My boyfriend and I got into an argument and he called his parents who live 2 hours away. His dad drove down within 2 hours..why?
Submitted: 5 years ago.
Category: Mental Health
Expert:  Dr. Rossi replied 5 years ago.

Hi,

 

If you're asking about the possible reasons as to why a grown up man would call his father after he had a scuff with his partner (you), the reasons can vary. Not knowing him or his side of the story or other dynamics of your relationship some speculations are 1/ he has a dependent relationship with his father 2/ he did not know how to deal with this and subsequent feelings and the one person he trusts is his father or 3/ he wanted some advice from another man on what to do 4/ his father has some sort of a hold on him and may have not approved of the relationship (your ex may have called to inform him that the relationship is over especially if he needs something from his father)

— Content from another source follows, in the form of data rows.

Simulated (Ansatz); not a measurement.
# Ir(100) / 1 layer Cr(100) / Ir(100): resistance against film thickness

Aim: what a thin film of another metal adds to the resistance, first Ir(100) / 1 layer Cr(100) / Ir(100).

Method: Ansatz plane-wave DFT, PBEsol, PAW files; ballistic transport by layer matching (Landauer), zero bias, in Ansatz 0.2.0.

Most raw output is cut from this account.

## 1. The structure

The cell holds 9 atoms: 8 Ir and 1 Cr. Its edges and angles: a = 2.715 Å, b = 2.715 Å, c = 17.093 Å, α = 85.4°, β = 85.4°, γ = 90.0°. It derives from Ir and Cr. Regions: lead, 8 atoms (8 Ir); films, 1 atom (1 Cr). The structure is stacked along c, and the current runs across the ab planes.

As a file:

Customer: replied 5 years ago.
His father didn't approve because I'm black. The lastthing I said to him on text sunday morning was to never contact me again. He came by my apartment yesterday and dropped off my important belongings..work related stuff. He had his friend text me to letme know it was there. He lives 40 minutes from me. Does it sound like our relationship is over ?
Expert:  Dr. Rossi replied 5 years ago.
From what you've shared it does appear to be over. You'd have to figure out what you'd want to do if he is to try to contact you later on and try to give you some sort of an explanation or want to get back together. Of course, you know him better and most likely what he'd do next. Him contacting his father than makes sense because think about there may be something he needs from his father ex: money.
Customer: replied 5 years ago.
We have been together for 4 years and broken up before, but never had parents involved. I haven't talked to him since Sunday and its been hard. I'm trying to use the NoContact method to give space, but at the same time I'm hoping he makes some kind of contact. I hate the way it all went down. Does it say something that he drove 40 minutes to drop off my belongings?
Expert:  Dr. Rossi replied 5 years ago.
Yes, dropping belongings is indicative that he's trying to remove anything that would give him a reason to talk to you (at least for the time being) Try not to cave in because he's as responsible for the argument as much as you may feel that you are. Four years is a long time and unfortunately if there had been arguments before, these may have rocked the relationship to this last incident.
Customer: replied 5 years ago.
Last quesion..do you think he is feeling hurt as much as me? Maybe second guessing himself on calling his parents?
Expert:  Dr. Rossi replied 5 years ago.
He may. After all, he was your partner for 4 years and that is not a small matter. Fights and breaking up are both hard things to deal with. It could very well be why he called his parents. Perhaps give it some time and see what comes up after feelings on both ends cool off a bit.
Customer: replied 5 years ago.
I promise this is last question...I gotta pick up my kiddo. We have been having fights because of his cybersex issues/trust. And I told his mom about it on Sunday. She said she didnt condone his behavior and saw why i was upset.. Do you think that with me telling his mom that he will get help for that? embarrased?
Expert:  Dr. Rossi replied 5 years ago.
He may get help especially if now she is telling him something to the affect of his behavior in addition to your feedback. He has to want to change regardless of the reason behind it.